Should copyright expire with the author?

Copyrights were granted under the Constitution to the creator. Perhaps it should die with the creator.

Even if the Copyright were changed to only 28 years, you don’t see Tony Hillerman, J.A. Jance, or Kathy Reichs taking 28 year to write each book. Come to think of it, that might not be a bad idea.

David says:

Re: Should copyright expire with the author?

Do you argue for all material goods to be ceased by the government when someone dies as well?

No, copyright should not be tied to the author’s life at all. A fixed amount of years from publication. That way everybody knows what he is selling or buying.

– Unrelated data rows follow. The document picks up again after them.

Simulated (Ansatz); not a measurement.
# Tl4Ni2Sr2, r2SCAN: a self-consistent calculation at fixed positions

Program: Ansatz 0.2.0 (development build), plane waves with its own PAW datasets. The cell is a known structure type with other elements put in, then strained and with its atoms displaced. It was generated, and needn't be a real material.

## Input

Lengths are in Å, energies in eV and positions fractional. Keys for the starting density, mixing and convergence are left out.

Retroactive copyright extensions are grave robbery, taking from the authors what they never sold, their cultural heritage, bleeding it dry for the sake of leeches who bargained for much less.

Anonymous Coward says:

Mootness and advisory opinions

Plaintiffs believe the Court should determine whether Happy Birthday is in the public domain

As long as Warner/Chappell does not own a valid copyright in the “Happy Birthday” lyrics, then, in a declaratory judgment action, the court should declare that the plaintiffs do not infringe Warner/Chappell’s non-existent copyright, and then just STOP RIGHT THERE. After the finding of non-infringment based on non-ownership, then the public domain question is moot, and the court shouldn’t touch it. Warner/Chappell is simply the wrong defendant in a declaratory judgment action against someone else.

The court should absolutely not issue an advisory opinion declaring how the court would decide the issue if the declaratory judgment plaintiff hauled a different declaratory judgment defendant into court.

Black Art (profile) says:

What is missing in this discussion

What I find interesting is that almost everyone is glossing over how they found the proof that the copyright was invalid. Someone actually looked at the evidence presented at discovery, found blurred images, and tracked down the original pages. Why is it only *those* pages were blurred? Warner hid evidence. The question is if they will be punished for that.